Can equation of trace of a matrix be deduced from properties of trace???
sto
Let A,B be nxn matrices over a field F and define a function tr on the
nxn matrices by the relation tr(A) = sum_i a_ii.
It is simple to show that, for u,v in F,
tr( u A + v B ) = u tr(A) + v tr(B)
and that
tr(AB) = tr(BA)
in which case, if PP' = P'P = I and C = P' A P, then
tr(C) = tr(P' {A P})
= tr({AP} P')
= tr(AI)
= tr(A)
so that similar matrices have the same trace. Furthermore, it is clear that
tr(I) = sum_i (1) = n
However, if I instead define tr as a linear map on the nxn matrices
having the property that tr(AB) = tr(BA) and tr(I) = n, how does that
imply that the trace must satisfy the relation tr(A) = sum_i (a_ii)? In
other words, how do you prove that the trace is the only linear function
having these two properties?
I suspect this has something to do with the linearity of tr and the fact
that a linear function is fully specified by its action on a basis. But
I don't see how the relation tr(I) = n would be enough to solve the
problem that way. Recall also that not all matrices are similar to a
diagonal matrix, so I don't see how similarity can be useful here.
Thanks
-sto
achille
Hint: Let E_ij, i,j = 1..n be the nxn-matrix with a
1 at i-th row, j-th column and 0 at other positions.
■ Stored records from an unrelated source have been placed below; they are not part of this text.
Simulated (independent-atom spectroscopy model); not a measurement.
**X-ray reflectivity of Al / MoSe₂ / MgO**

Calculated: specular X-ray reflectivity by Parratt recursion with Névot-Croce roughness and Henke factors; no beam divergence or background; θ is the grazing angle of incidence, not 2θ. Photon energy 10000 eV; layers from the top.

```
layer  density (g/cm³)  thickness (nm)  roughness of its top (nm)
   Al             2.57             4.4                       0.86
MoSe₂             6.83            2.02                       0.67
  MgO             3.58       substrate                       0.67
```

For i != j, let P_ij = E_ij + E_ji:
What are the products between E_ij and E_jj ?
What are the products between P_ij and E_ii P_ij ?
Herman Rubin
> and that
> tr(AB) = tr(BA)
> Thanks
> -sto
There is enough information. The matrices similar to a diagonal
matrix form a basis for all matrices, so it enough to
prove it for diagonal matrices. In fact, the matrices
which are 0 except for an element on the main diagonal
and either 0 or another value on the same row or column,
and it is easily seen that the off-diagonal element does
not change the similarity class.
Also, the matrices which are 0 except for one diagonal
element 1 are all similar, so must have the same trace.
Since their sum is I, their trace is 1. The rest follows
easily.
--
This address is for information only. I do not claim that these views
are those of the Statistics Department or of Purdue University.
Herman Rubin, Department of Statistics, Purdue University
hru...@stat.purdue.edu Phone: (765)494-6054 FAX: (765)494-0558
quasi
Hints:
Call your new function Tr and the old one tr, say, so as not to
confuse things. You want to prove Tr = tr.
As you noted, Tr is linear on the space of n x n matrices so it
suffices to prove Tr = tr on a basis.
Consider the set S of n x n matrices with exactly one entry equal to 1
and the rest 0.
First look at those elements of S where the entry of 1 is on the
diagonal. Note that they are all similar to each other, hence Tr gives
the same value on all them. Deduce that Tr must yield a value of 1 for
each of them.
Next look at those elements of S where the entry of 1 is off the
diagonal. Pick one, A, say. Find a matrix B such that AB = 0 but BA =
A. Deduce that Tr(A) is zero.
quasi